As the sun lowers earlier in the sky, and the leaves began to fall, many farming families start facing the same challenge — time with each other is scarce.
Many times moms are turned into taxi services, carrying kids, food, and equipment to their designated places. Dads put in long hours in the field, sometimes not seeing children except for waking them up and tucking them in at night. But families will be families.
John Kuegel Jr. owns and operates Old Lyddane Farm, one of two dairy farms left in Daviess County. In the 1970’s, there were over 70 dairy farms in the area. In 2003, there were less than ten, and now there are only two.
“To succeed, you have to have a child that’s willing to come in and do the same thing. If you’re going to do that, you have to prepare the business to accept that partner,” Kuegel says, talking about the future of his farming operation and his dairy barn. “Most of the kids that come up, they have done enough work on the farm, especially the dairy, that they don’t want to milk cows.”
The Kuegel family knows this story all to well. In the 1970s, the Kuegel’s had four dairies in the family. Each decade a dairy closed to either a lack of interest or plunging milk prices.
“Well I think I’m going to take over the family farm. My favorite part is when the silage comes in. I like the smell.” says John’s son, Josh, 11.
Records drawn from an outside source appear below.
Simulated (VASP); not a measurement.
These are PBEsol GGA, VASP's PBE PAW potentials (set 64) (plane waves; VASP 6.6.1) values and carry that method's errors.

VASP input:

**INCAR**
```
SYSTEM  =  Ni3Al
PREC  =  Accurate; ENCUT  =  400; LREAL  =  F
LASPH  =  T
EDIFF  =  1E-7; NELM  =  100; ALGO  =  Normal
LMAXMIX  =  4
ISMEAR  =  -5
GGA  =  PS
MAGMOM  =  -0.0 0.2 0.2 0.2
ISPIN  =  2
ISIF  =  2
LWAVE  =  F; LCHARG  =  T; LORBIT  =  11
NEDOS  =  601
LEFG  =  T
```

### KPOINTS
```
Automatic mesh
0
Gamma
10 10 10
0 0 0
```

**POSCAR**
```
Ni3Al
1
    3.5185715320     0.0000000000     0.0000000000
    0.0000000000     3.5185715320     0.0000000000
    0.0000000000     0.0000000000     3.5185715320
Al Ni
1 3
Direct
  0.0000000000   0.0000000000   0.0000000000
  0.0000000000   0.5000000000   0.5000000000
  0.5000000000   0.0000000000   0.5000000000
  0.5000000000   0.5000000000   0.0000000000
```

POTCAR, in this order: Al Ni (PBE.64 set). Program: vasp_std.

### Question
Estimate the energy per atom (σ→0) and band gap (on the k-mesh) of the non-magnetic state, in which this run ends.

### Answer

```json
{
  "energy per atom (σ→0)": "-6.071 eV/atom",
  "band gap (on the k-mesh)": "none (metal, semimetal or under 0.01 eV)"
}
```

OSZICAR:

The Kuegel family, like most farming families, are forced to make time for each other during harvest months. John spends long hours making sure the crop is in before winter. Besides Old Lyddane Farm, John and his crew also mange some 13 other farms for the owners in the area.
No matter the hurricane of activity and work, the family has special moments built in, whether it is a picnic on the back of wife, Leigh Ann’s, car in the middle of a corn field, a fall hay ride, or the pizza dinner they enjoy every Friday night. The Kuegels throw out a blanket in their family room and sit around telling stories, laughing at T.V., and enjoying pizza from a local pizzeria.
“If the diary is the center, all the work we do revolves around it twelve months a year,” Kuegel said. “It gets to the point that when it’s seven days a week, well, we have always tried to have good help.” John credits his employees and the help they give as what allows the Kuegels to have the family time they do have.